Suggestion: dynamic array operations

Thu Sep 7 05:34:50 PDT 2006

On Wed, 06 Sep 2006 15:43:42 -0700, Sean Kelly <sean at f4.ca> wrote:

>Gregor Richards wrote:
>> Erm, totally misread everything.  Wowza.

No problem.

To be honest, I regretted posting. I have a habit of being too abrupt
and causing offense. Plus I have a lot of time on my hands ATM, and
getting bored and writing reams on silly stuff can easily end up
looking like criticism. Sorry if thats what happened.

>Not necessarily.  Appending to an array that doubles its size on 
>reallocations is an amortized O(1) operation.

That reminds me of an article in Dr. Dobbs, back when I subscribed.
Got a few good ideas from that. It might be time to get their latest
CD again, if I can afford it ;-)

Array size doubling can sound like a terrible waste of memory, or at
least it did to me when I first read about it. But then again,
efficiency with data structures is all about trade-offs.

I have a thing about multiway trees (B trees, B+ trees, etc). In
memory, not just on disk. Compared with binary trees, they have better
locality and cause less heap fragmentation for the same reasons that
arrays do, though not to the same extreme. But if you like multiway
trees, it is absurd to complain about the memory waste when doing
array size doubling. Both guarantee that the memory allocated is at
least 50% used, barring very very small datasets, but multiway trees
have per-node overheads. And (for B+-style trees) branch nodes that
don't hold data items at all.

Data structures are kind of a horses for courses thing. These days,
you can get away with a lot while using whatevers to hand. Bung a few
thousand items in any container and you won't have much to worry
about. Custom allocators can fix a lot of problems even when they do
show up. Even so, those choices always have costs as well as benefits,
as the dataset gets bigger, and those costs can sometimes be a big
problem.

I was surprised to see hash tables built into D. I had that one in my
'scripting language' stereotype. But it's probably a good thing.
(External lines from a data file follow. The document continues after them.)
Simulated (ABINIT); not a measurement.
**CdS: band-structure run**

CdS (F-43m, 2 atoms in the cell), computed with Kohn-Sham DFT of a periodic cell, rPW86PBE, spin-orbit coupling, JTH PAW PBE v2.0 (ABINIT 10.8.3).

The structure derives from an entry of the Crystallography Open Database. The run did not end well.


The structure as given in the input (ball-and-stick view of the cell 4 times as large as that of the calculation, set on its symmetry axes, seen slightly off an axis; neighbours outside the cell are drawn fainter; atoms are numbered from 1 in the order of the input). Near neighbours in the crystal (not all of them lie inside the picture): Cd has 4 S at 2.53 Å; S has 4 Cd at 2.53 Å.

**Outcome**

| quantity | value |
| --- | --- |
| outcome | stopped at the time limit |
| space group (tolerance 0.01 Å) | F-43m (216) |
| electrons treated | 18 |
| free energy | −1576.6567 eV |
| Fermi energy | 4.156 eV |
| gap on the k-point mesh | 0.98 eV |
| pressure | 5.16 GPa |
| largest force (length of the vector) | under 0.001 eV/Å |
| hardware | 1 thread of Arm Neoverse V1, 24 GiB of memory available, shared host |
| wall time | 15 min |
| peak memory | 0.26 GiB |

But I still think there should be alternative containers in the
library (assuming they're not there anyway and I've just missed them).
I know the term 'perfect hash', but the term is precisely that - not
'perfect container'! There are things that hashtables can't do (or at
least, can't do very efficiently for large datasets) like in-order
iterating or picking out an ordered subrange.

-- 
Remove 'wants' and 'nospam' from e-mail.